The life of a star has been a matter of intrigue and a genre of filmmaking for decades. The curiosity around it, over the years, has drawn several storytellers to delve into their own industry. Netflix’s The Fame Game starring Madhuri Dixit is yet another attempt, but one which shines bright with brilliant acting performances, powerful frames, impressive soundtrack and music that doesn’t stay just in the background.

Madhuri Dixit effortlessly plays Anamika Anand, a veteran Bollywood star whose life and layers unfold as the eight-episode series plays out. The Fame Game puts the spotlight on the glamour and struggles of Anamika Anand’s life, navigating through the many roles that she plays off screen. It begins with the disappearance of Anamika Anand shortly after returning from an award function, then goes into a flashback to trace her roots, life and people, who comprise her world. Her family, including her husband Nikhil More (Sanjay Kapoor), son, daughter and mother, is questioned by ACP Shobha Trivedi (Rajshri Deshpande). To trace her, ACP Trivedi attempts to solve the jigsaw that Anamika Anand’s life has become — her struggles to keep the family together despite an abusive marriage, conflict with her mother who knows nothing but to dictate, and her personal and professional relationship with co-star Manish Khanna (played by Manav Kaul).

Each episode cuts through present and past timelines, as Ambika Anand tries to rescue herself, her son Avinash (Lakshvir Singh Saran) and her daughter Amara (Muskkan Jaferi).

Many in the past have attempted to show the dark side of glamour and glitz, but few have been able to capture the overtones. The Fame Game falls back to stereotyping, in order to show the black and white. Troubled marriage, abusive husband, dictatorial mother, gay son, lover who struggles with addiction and bipolar disorder and an actress who wants to be the saviour — a prescription that has been served in different permutations and combinations in the past as well. This, however, is overshadowed by strong dialogues that leave a mark.

When Anamika Anand tells her daughter who wants to follow in her footsteps, ‘Fame is not glamour, fame is dangerous’, one can’t ignore the bitter truth behind her scepticism. While it captures the essence, The Fame Game retorts to uni-dimensional characters, apart from that of Anamika Anand.

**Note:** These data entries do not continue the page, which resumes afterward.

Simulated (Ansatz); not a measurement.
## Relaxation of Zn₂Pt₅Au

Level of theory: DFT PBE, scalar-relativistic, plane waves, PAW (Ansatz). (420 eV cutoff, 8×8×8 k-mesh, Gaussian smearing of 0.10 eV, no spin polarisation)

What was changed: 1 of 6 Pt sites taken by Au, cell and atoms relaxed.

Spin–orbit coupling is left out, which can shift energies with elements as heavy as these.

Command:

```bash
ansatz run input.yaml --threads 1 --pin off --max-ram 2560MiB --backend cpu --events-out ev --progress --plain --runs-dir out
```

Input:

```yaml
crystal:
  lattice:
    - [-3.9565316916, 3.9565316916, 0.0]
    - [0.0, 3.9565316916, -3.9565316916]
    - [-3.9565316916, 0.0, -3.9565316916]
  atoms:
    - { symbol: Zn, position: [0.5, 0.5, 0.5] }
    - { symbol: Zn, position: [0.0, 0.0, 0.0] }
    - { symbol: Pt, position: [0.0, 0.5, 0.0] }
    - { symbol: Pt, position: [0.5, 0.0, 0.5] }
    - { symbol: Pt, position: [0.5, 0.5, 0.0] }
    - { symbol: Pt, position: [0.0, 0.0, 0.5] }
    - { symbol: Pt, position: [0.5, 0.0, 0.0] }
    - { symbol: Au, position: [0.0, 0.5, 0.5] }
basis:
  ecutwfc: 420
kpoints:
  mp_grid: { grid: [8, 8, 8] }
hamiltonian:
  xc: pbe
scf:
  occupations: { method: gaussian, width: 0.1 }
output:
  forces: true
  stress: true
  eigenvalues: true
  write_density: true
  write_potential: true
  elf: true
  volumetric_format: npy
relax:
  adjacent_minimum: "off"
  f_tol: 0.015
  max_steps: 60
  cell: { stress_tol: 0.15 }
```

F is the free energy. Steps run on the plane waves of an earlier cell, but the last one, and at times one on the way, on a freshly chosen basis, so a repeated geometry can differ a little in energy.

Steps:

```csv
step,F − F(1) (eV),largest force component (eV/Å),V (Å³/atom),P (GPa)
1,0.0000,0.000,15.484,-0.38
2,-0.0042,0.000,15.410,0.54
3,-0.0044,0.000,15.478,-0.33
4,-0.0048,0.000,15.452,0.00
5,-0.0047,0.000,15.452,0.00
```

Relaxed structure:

Sanjay Kapoor and Madhur Dixit reunite on screen after years.

The slow pace of the show is covered by Madhuri Dixit’s flawless acting, she effortlessly transitions from playing an ambitious diva to a protective mother. Sanjay Kapoor, tries to bring in a matrix of emotions, but with little success.

While the plot moves swiftly and the suspense keeps you on the edge, till the second last episode, The Fame Game also beautifully weaves the conflicts surrounding homosexuality, bipolar disorder, addiction, abuse and identity.

Anamika Anand helps her son cope with his identity and dilemma as she too struggles to find her happiness. And as her daughter rages a battle with herself over the idea of ‘beauty’, Anamika gets a flashback of her own journey.

Homosexuality, myths, battles around it have been sprinkled across multiple characters. And while bipolar disorder and addiction get nothing but a couple mentions, Manav Paul does an apt portrayal.

There can never be enough said about what goes on ‘behind the curtain’, but this fictional Netflix series makes a commendable effort to give a glimpse, not just into the life of a star, but also into that of a woman, lover, mother, wife and daughter. As a young Anamika Anand runs in an attempt to escape, one can’t help but notice the vague similarity with the final sequence of Francois Truffaut’s ‘The 400 Blows’.